When will Scrivener support iCloud (or the way around)?

Ga
Garymoore
Posts: 1
Joined: Sun Jun 09, 2019 3:30 pm
Platform: Mac

Sun Jun 09, 2019 3:48 pm Post

hi all
I've just become prt of the family and have an iMac and a MacBook .
So can i ask this please?
if i save a file on my MacBook, obviously it uploads to iCloud and will update the file on my iMac when i opened it later, like any other file does. Can you just open up and work away this way?
many thanks and I'm looking forward to getting to grips with scrivener.
Gary

User avatar
devinganger
Posts: 1727
Joined: Sat Nov 06, 2010 1:55 pm
Platform: Mac, Win + iOS
Location: Monroe, WA 98272 (CN97au)
Contact:

Mon Jun 10, 2019 7:26 am Post

Kinsey wrote:PS - Interesting to see some posters here speculating as to the future while simultaneously trying to shut down other threads with similarly speculative musings :?
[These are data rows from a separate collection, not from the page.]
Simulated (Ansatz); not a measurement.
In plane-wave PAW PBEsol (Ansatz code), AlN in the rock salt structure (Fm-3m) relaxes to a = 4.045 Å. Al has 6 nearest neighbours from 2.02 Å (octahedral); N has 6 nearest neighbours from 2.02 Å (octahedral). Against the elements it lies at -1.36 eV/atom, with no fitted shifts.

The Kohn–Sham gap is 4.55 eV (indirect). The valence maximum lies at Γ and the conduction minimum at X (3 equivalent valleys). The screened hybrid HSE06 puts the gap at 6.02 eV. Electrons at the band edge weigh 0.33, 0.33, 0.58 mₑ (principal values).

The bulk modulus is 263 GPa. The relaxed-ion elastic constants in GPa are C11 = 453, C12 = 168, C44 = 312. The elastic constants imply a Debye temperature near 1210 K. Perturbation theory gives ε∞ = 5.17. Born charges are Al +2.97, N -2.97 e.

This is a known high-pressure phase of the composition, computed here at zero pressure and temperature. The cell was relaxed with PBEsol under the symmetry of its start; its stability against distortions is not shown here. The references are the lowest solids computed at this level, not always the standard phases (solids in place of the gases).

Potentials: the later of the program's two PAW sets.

I can't speak for anyone else, but I will note that if one is willing to do the search work, one can find numerous posts where KB has in the past provided specific detail about how MacOS and iOS differ even in basic technologies like the RTF text system (which is where we get the basic Scrivener capability for things like Scrivenings) and how iOS is currently lacking in its support, and how iOS (and now, I guess, iPadOS) would have to provide more feature parity in order for iOS Scrivener to become anything close to equivalent even in core functionality with PC Scrivener.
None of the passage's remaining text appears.